Last year's Columbine High School massacre, which saw two teenagers kill 12 of their fellow students and a teacher on 20 April 1999, led to a rhetorical assault on Hollywood, unprecedented in recent times.
Politicians, religious leaders, and parents pounced on the American entertainment industry and pronounced its violent films, TV shows and video games were largely to blame for the acts of the Colorado teen killers.
The film industry came under exceptionally strong fire and it was left running for cover. Big name stars like Leonardo Di Caprio renounced violent movies.
Miramax Films, nervous that they had a picture in the pipeline called Killing Mrs Tingle in which teens kidnapped their teacher, announced they were changing the title to Teaching Mrs Tingle.
There was much soul-searching among production executives as the country witnessed one of the most intense debates over screen violence.
Business as usual
At the time the prospect of some form of censorship of violent pictures seemed a distinct possibility. But one year later it seems to be business as usual.
American Psycho, a film based on one of the most violent novels of all time, has just been released, but its director found she faced a bigger battle over the sex scenes than she did over the violence.
The Matrix, a highly polished, but unashamedly violent picture won four Oscar trophies last month and became one
of the biggest blockbusters of 1999.
The appetite for violent Hollywood entertainment appears unabated and the legacy of Columbine minimal.
But the Columbine massacre did provoke a response from Washington and it was more than just words of condemnation.
President Clinton ordered a Federal Trade Commission investigation, still ongoing, into how Hollywood markets violent and sexual material.
Government controls
Specifically, the government agency is trying to find out if the entertainment industry promotes adult oriented material to children. If there is evidence to implicate the film industry then it could open up the studios to expensive lawsuits.
Also, in reaction to Columbine, the recent Republican Presidential candidate Senator John McCain introduced the Media Violence Labelling Bill.
If his legislation is enacted it would force entertainment companies to adopt a universal content rating system.
Even though Washington has taken action the view now is that there seems little prospect of government controls over screen violence any time soon.
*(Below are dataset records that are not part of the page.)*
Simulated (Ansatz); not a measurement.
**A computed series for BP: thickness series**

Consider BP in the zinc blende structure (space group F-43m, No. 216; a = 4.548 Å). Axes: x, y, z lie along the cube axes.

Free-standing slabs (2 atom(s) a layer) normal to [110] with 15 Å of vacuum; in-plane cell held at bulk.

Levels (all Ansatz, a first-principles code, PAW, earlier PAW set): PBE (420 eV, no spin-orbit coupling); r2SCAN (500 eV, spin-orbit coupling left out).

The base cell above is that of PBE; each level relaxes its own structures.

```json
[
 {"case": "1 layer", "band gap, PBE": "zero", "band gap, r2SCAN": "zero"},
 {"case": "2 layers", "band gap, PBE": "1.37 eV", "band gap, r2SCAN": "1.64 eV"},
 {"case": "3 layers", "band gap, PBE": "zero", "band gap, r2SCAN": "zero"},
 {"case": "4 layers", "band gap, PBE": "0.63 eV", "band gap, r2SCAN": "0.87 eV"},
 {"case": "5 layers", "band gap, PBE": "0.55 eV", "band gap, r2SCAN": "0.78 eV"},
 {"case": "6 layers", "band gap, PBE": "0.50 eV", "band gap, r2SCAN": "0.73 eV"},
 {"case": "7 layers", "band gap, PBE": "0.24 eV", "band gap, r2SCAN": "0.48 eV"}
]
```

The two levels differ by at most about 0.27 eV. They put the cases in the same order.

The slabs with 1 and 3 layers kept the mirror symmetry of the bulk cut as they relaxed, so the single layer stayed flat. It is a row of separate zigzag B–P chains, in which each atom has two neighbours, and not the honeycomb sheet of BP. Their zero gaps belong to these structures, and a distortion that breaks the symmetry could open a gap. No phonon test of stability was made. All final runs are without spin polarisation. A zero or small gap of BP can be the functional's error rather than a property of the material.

Partly this is because the film industry can claim that it has a constitutional right, under the First Amendment, to be free of any government interference over its content.
Also, the powerful underlying reality remains that America's violent entertainment sells, at home and abroad, and Washington has little desire to reduce the profitability of one of its biggest foreign money earners.
Growing unease
This means that all politicians can do is try to shame the Hollywood studios or individual directors if they create an inflammatory work directed at teens that seems capable of instigating a violent act.
The more noticeable legacy of the Columbine tragedy is that it has left the entertainment industry with the very distinct view that the American heartland is no longer some idyllic trouble-free zone.
The idea of a pathology at large in middle America has given recent films like American Beauty and Boy's Don't Cry, in which a woman masquerading as a man in Nebraska is murdered, a compelling urgency.
Columbine proved that nasty things do happen in nice suburbs, not exactly an original idea, but it's a notion that now in the wake of Columbine has even greater currency in Hollywood.